On the cost saving side, then I'll ask Xavier to comment on the FX, but on the cost saving side, we are - we had a very - another very good year. As you know, this is not just a process that we follow every year. It's just a part of our culture. It's a relentless focus on our part to find savings, to be more efficient, and to be as frugal, fit, and agile as we can. And we're excited because at this point in time, we have identified a higher number or a better number in savings for this year versus where we were last year, again, at this point in time. Still got a lot of work to do to ensure we get to at least the number we achieved this year, but given the way we're starting, we feel pretty confident that we should be at least at 1.5 billion pesos, hopefully higher than that.
Hi, Bob. On the FX, we have some partial hedges that will only go for next two or three months, I think. We don't - and the pricing that we have of the spot peso right now, our comp will be very positive on these at least first two quarters. Going forward, we'll have to wait and see. You ask for a view. I really - I don't think that we can answer much on that, except that, hopefully - that hope that it stays at the low level to where it is.
And Xavier, just to make sure I understood, on your FX positions for the next couple of months, is that something that’s rolling? And when would you expect to start to cycle into an MXN that’s stronger than ‘19?
Yes. There's something we did, both in terms of hedging that will be a little bit higher than the best stance at this point, still at much, much better levels than where we were at this point last year. And by second quarter, we should be able to start seeing the - reflecting the prices that you're seeing in the market currently.
And the hedges, the hedges are only partial. So, we're definitely seeing a benefit.
Awesome. Thank you very much, and again, congratulations on the recorder.
We'll take our next question from Antonio Hernández with Barclays.
Hi, good morning. Thanks for taking my question. Congrats on the results. My question is regarding MSP. Group pricing of course has helped quite a lot, and you mentioned that you've seen a little bit more of a balanced structure in terms of pricing and volumes. For these vehicles, what are the strengths in efficiency that you've seen lately? Anything worth highlighting there? Thanks
Antonio, I'm going to try and answer the question as best I understood it, because you're not coming out too clearly. But if I understand correctly, you want to understand a little bit better about the balance of volume and pricing. But I can tell you, for the fourth quarter, particularly on consumer products and our professional business, really the growth came from pricing still, but as you look at it sequentially, fourth quarter versus third quarter, we did see improvements in our volumes. So, they were quite a bit in better shape by the fourth quarter. Coming into the year, we expect, again, this to be a little bit more balanced. We will be very careful in analyzing where we need further pricing, given the cost pressures that we're seeing. But there are certain categories where we will really focus on just being a little bit more aggressive in terms of volume and getting back some of the share that we lost as we pushed pricing forth. And understanding that consumers will be stretched this year as inflation continues to bite their budget, we will be, again, managing a strategy that will try and balance - better balance both volume and pricing going forward. Hope that answers the question.
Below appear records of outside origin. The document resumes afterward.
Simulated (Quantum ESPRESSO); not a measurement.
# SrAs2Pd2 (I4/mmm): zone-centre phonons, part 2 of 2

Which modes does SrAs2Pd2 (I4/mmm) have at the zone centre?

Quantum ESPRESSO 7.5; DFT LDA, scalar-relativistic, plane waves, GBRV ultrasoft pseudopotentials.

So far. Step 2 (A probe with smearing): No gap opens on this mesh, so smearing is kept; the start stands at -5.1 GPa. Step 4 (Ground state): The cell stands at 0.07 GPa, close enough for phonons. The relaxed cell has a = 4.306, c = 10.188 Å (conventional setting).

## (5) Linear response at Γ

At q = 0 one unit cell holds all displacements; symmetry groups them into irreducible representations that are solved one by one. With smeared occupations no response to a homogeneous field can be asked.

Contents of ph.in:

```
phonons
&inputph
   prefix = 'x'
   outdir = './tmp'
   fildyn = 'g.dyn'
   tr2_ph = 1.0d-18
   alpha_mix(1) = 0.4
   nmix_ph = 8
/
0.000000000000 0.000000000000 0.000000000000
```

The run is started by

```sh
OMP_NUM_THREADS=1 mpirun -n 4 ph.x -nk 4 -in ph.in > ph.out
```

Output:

Yes. Thanks for that. And I just wanted to know a little more about elasticity. Are there certain categories for these market share losses that you're gaining back took place, or for the different categories, what’s worth highlighting there in terms of elasticity and competitive pressure, and you’re gaining back. In terms of categories, what are you seeing? Thanks.
Right. Look, in terms of the categories where we've lost share, when I take a look at the different categories, we're really talking about three or four where we saw some slight decreases in share. Most of our categories are either flat or increasing for the year. So, that's a really, really good sign, particularly after a year where we needed to push pricing a little harder. On the categories, where we've seen some share decline, again, we led price increases, but we've seen competitors follow. And as they've done that, now with our innovations and our commercial execution, we're starting to see our shares come back. So, it’s a dynamic that usually happens when we put price into the market. And - but we will monitor very closely this year what's in the best - what's best for each category, and then decide how to move forward as hopefully some of the volatility that we're seeing in raw materials subsides.
Okay. Perfect. Thanks, and have a great day. Thanks.
We'll take our next question from Luis Willard with GBM.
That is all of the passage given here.